Well, if you don’t, I’ll tell you. What I’d like to know is: What’s the point of baby talk?

This is a bit of a disingenuous question, because I’m going to give you some possible answers. But I’m not entirely sure which of them, if any, is right. Linguists don’t agree on this. Seriously: You can take courses from different professors who will tell you directly contradictory things with equal certainty.

You may not know the term motherese, but I’m sure you’ll recognize what it is when I tell you it’s that way many people speak to infants (also to dogs, sometimes to cats, and sometimes even to senior citizens). Linguists have several terms for this. The classical term is motherese, which has fallen out of fashion a bit in recent years. Caregiver speech is sometimes seen, though more technical-sounding options are infant-directed speech and child-directed speech.

It turns out that motherese is fairly similar in most languages: Shorter phrases, simpler grammar, different versions of words, repetitions, slower speech, higher pitch, very exaggerated pitch contours (just think of someone saying to a baby, “Who’s that? Say hiiii!”), and more exaggerated vowel contrasts (wider-open “ah”s, tighter “ee”s, and so on).

The idea, according to some, is that all of this is important to help babies learn language.

But is motherese important in child language learning, really?

Well, here’s the thing: In some societies, they not only refrain from using baby talk, but also refuse to speak to babies at all. Linguists who hold no truck with motherese will quickly point to work by Elinor Ochs of UCLA in which she contrasted the helpful, encouraging, accommodating, motherese-using approach common in America with that of societies such as Western Samoa, where children who can’t talk aren’t spoken to directly.

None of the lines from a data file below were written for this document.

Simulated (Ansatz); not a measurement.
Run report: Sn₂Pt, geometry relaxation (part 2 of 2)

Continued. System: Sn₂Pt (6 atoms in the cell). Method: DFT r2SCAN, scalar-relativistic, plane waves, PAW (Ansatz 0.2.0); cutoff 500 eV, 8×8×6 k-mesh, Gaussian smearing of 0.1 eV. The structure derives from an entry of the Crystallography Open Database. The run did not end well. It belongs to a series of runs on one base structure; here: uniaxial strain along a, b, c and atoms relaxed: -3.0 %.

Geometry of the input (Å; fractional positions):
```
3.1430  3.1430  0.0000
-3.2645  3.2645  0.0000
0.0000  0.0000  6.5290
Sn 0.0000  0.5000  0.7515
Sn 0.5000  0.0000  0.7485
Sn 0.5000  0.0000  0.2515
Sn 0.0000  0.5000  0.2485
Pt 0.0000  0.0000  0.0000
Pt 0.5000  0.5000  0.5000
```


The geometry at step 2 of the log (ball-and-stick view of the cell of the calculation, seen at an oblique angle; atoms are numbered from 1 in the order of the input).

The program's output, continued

Furthermore, when Samoan children are learning language, if they say something unclear, the parent doesn’t guess what it is and help them along—he or she just tells the child it can’t be understood. And how does this affect Samoan language learning? Well, obviously the children learn language. After all, the parents were once infants, too.

So does that mean motherese has no effect on children’s language learning? In fact, there is some evidence that it may help.

First of all, babies—especially ones half a year old or less—seem to prefer motherese. This isn’t really surprising; babies also like bright colors. Bigger contrasts seem to appeal to them more: Big rises and falls in pitch, mouths open wide or closed tight when speaking, etc.

Second, some aspects of motherese do seem to correlate with better language learning in infants. Studies have found that infants appear to detect such things as syllable and phrase boundaries better when hearing motherese, and that infants spoken to with motherese appear to be better at identifying differences between consonants.

A common hypothesis is that better ability to discriminate sounds leads to better ability to learn words and grammar. Some studies have indicated that how mothers talk to infants before they’re old enough to speak can have an effect on the children’s language abilities a year or so later.

However, the studies that show positive effects only focus on specific areas. Also, they don’t show overwhelming effects and other studies have not found any meaningful effects at all.

There are also factors that are very hard to filter out. For starters, we have to remember that most of the speech an infant hears is normal speech, not motherese, because most of the speech it hears is not directed towards it. And not all the speech directed to the infant will be motherese, either—it’s unlikely that every person who speaks to the baby will use motherese. Finally, women who use motherese will hopefully speak differently when speaking to adults, and the babies will overhear that, too. Not to mention that motherese isn’t likely to help children learn much about grammar directly, considering it’s so often grammatically incomplete or plain wrong.

So if motherese has positive effects, they are not enough to make the difference between a child genius and a semiliterate Neanderthal, and may not even be enough to make the difference between a B+ and an A– in English class years later.

And that’s if it has positive effects. The evidence is inconclusive enough so far that it will continue to make developmental linguists’ careers for decades to come. But I know two things that shape my opinion on whether to use motherese:

First, two of the most highly literate, grammatically acute people I know, with the largest vocabularies, grew up with linguist parents who never used motherese with them.

Second, motherese drives me absolutely nuts. Yesss! Yes it does! Oh yeeeeeesssss! Doesn’t it drive you nuts too?! Doesn’t it? Doesn’t it?!